MG’s cousin was running late for lunch. He walked to pass the time, as anyone might, around the East Harlem neighborhood where they’d agreed to meet up. As he turned a corner, MG saw something that froze him mid-step: a school.
“I’m just stuck here like a deer in the headlights. Like where should I go?” MG recalled. He hurried away, walked a couple of blocks, then made another turn. Another school.
“I just went into a store and hid,” he said. He sipped on a coffee until his cousin showed up.
Under New York state law, MG isn’t allowed to step—let alone live or work—within 1,000 feet of school grounds. In a dense area like New York City, where the 52-year-old has lived most of his life, it’s virtually impossible to comply with the restriction: It applies to some 85 percent of residential areas in the city. In Manhattan, it’s 95 percent.
The New York Civil Liberties Union filed a federal class-action lawsuit on Tuesday, on behalf of MG and three other anonymous plaintiffs, seeking to overturn the law imposing what it calls the “banishment zone.” Known as the Sexual Assault Reform Act, or SARA, the law went into effect almost 25 years ago—part of the state legislature’s response to the sex-offender panic that had swept the nation.
The law bans thousands on the state sex offense registry from entering school zones. Its language is sweeping—applying to some, like MG, whose offenses weren’t sexual. According to the lawsuit, he confronted a group of kids during an intoxicated mental breakdown and grabbed one of them, landing him kidnapping and unlawful imprisonment convictions—two broadly defined, nonsexual offenses that can put someone on the registry.
MG has a wife, five children, and a church community on Staten Island, but he has to live over an hour away. He spends his nights in a homeless shelter on Wards Island, in the middle of the East River, where there are no schools—and few jobs, scant access to transit, and little opportunity.
“I don’t know where I can actually go sometimes,” he said. “I’m so extra cautious, paranoid of going back to prison for this nonsense.”
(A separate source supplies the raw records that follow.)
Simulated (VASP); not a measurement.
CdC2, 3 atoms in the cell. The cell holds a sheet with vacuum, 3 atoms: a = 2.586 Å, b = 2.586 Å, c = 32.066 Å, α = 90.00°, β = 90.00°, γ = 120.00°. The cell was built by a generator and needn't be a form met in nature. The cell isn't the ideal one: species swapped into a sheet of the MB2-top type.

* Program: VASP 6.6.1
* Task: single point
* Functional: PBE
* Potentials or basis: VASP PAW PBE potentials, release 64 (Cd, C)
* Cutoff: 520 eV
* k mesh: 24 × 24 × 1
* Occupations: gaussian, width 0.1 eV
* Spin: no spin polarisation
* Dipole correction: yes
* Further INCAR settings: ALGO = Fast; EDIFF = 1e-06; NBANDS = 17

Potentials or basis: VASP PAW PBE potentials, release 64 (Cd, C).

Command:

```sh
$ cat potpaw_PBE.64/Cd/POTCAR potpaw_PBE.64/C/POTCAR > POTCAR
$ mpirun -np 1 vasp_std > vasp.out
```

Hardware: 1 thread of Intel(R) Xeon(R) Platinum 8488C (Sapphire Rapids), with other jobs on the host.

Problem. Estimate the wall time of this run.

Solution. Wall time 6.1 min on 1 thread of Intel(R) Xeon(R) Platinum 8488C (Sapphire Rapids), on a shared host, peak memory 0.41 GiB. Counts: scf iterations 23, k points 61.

SARA’s application is mercurial. MG said parole officers have given him conflicting guidance on where he’s allowed to go—a common complaint, according to civil rights attorneys.
That nebulousness prompted the NYCLU to argue that SARA is “vague, expansive, and unnecessary,” violating the Constitution’s 14th Amendment. If the suit prevails, it would leave New York’s sex offense registry intact, but eliminate the 1,000-foot rule for schools.
While advocates have found little success fighting SARA in New York courts, there’s precedent for change at the federal level. In 2016, a federal appeals court ruled that Michigan’s sex offense registration law was unconstitutional, specifically citing a provision that prevented registrants from living, working, or “loitering” within 1,000 feet of a school. The state appealed to the Supreme Court, which declined to take on the case. Last year, a federal judge ruled that Rhode Island’s 1,000-foot residency restriction was unconstitutionally vague.
“Individuals subject to SARA have no idea where they can walk, commute, or live,” the NYCLU charges in its federal lawsuit, “without fear of reincarceration.”
On the heels of the 1990s sex offender panic and the Clinton Crime Bill, every state and the federal government created registries, most of them public, of those convicted of sex offenses. As an addendum to New York’s sex offense registration law, SARA applies the 1,000-foot rule to parolees on the registry whose victims were minors, as well anyone a judge deems at the highest risk of re-offending, no matter their victim’s age.
Researchers have argued that such restrictions do little to deter sex crimes. Studies focused on Missouri, Michigan, and Florida have found that they have little to no effect on sex offense recidivism, and the US Department of Justice has acknowledged that there is “no empirical support” for the notion that the restrictions serve as a deterrent. In 2017, under the Trump administration, the Justice Department wrote that severe restrictions can instead carry “unintended consequences,” such as the loss of housing and social stability, that “aggravate rather than mitigate offender risk.”
According to SARA’s opponents, the law is counterproductive from a public safety perspective. New York’s parole officers are already allowed to tailor parole conditions to a number of factors, including proximity to “vulnerable populations.”
“What SARA does is force [the parole system] to impose a blanket restriction on everyone subject to the statute, without regard to whether that restriction makes sense,” Lisa Napoli, director of policy and strategic litigation for Appellate Advocates, told New York Focus last year.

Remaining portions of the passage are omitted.